Baked goods and a cold beer taste so much better at 5,300 feet.
The recently plowed McKenzie Pass Highway is car-free until at least June 16, according to the Oregon Department of Transportation, giving cyclists seven weeks — maybe more — to enjoy the historic route between Sisters and McKenzie Bridge pretty much all to themselves.
“It’s a chance to get out there real high in the Cascades without cars,” says Jim Bucarelli of Eurosports, a bike and ski shop in Sisters. “Not that it’s even that bad with cars.”
True, but riding bikes without cars is a whole different kind of nirvana. So on Saturday I made my way up the pass to see how far the snowplows had gone.

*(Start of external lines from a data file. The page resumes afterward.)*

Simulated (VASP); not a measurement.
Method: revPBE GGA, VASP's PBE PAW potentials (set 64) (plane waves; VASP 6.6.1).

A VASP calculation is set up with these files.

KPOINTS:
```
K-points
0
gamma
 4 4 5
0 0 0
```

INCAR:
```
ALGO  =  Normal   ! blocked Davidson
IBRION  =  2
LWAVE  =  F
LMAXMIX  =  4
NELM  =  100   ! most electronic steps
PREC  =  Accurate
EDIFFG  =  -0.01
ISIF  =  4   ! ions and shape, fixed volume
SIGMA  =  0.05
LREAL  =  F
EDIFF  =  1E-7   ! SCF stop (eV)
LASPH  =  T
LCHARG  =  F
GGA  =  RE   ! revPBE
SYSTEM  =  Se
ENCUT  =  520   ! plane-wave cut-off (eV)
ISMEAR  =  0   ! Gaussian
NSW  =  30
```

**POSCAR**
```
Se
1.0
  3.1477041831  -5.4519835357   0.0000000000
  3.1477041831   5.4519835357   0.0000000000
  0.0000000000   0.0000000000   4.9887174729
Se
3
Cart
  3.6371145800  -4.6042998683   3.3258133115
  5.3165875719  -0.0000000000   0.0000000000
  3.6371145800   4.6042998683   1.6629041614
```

Starting in downtown Sisters — I began at Eurosports to chat with Bucarelli about road conditions — the route up to the summit and the Dee Wright Observatory is approximately 16 miles. (Note, fill up on water in town before you ride. While the Cold Springs Campground about 5 miles outside of Sisters has water, it may or may not be turned on at this time of year.)
The first 9-mile segment of the trip takes riders west of town on state Highway 242, past Sisters middle and high schools through the Deschutes National Forest.
Starting at an elevation of about 3,000 feet in Sisters, cyclists gradually climb approximately 900 feet over 9 miles before reaching the east snow gate, which is where the car-free goodness begins.
Almost immediately after the gate, snow starts to appear along the roadside. At first scattered in patches, the snow eventually becomes a constant companion, one that at times towers over riders on both sides of the road. To save money, ODOT first plows a path down the center of the highway over the McKenzie Pass, then lets the road clear naturally as the snow melts before plowing it again later in the spring. This makes for the canyonlike white walls that define the ride.
While the ride to the snow gate is one long, gradual climb, the final 6-mile stretch before the summit has more curves and elevates more dramatically. Riders go from about 3,900 feet at the snow gate to 5,300 feet at the observatory. The last part of the ride is more fun with the snow, the flow of the road, and the hint of lava rock that appears more frequently. But it is a climb.
On my trip Saturday I pretty much had the road to myself. I saw one Strava all-star making good time between the snow gate and Sisters, a couple of friendly folks on their bikes near the gate, and one cheery guy and gal on a recumbent bike making their way up as I was on my way down. Oh, and one super-fit woman I crossed paths with who had skis — SKIS! — on the back of her bike.
My aspirations were not so high. Pedaling at a leisurely pace, I made the summit about two hours after leaving Eurosport. I intended to snack at the top of Dee Wright, but while the roads are plowed all the way to the west snow gate near McKenzie Bridge, the stairway to the top of the observatory is still packed with snow. With a light dusting coming down, I plopped in the middle of the road and unpacked an old-fashioned donut from Sisters Bakery and a can of Kolsch from Bend’s Worthy Brewing.
Life was good atop the mountain.
Views in any direction on the summit are typically outstanding, with the Three Sisters to the south and Mount Washington to the north. Snow clouds limited visibility a bit on Saturday, but in some ways they made Dee Wright, a black castle in an island of snow, stand out even more.
With snow falling and the afternoon fading, I finished my treats and made my way back down the same way I had come. Without pushing it, I rolled back into Sisters in about 35 minutes. The ride down is as full-throttle as you want it to be, but beware of small twigs and sticks all over the road. Not much of a nuisance on the way up, the little branches can become death traps when you are traveling at 30 miles an hour.
A final tip here: dress warm. The temperature in Sisters reached the high 40s on Saturday, but at the summit it was closer to 30. I was glad I brought ski gloves to wear near the top.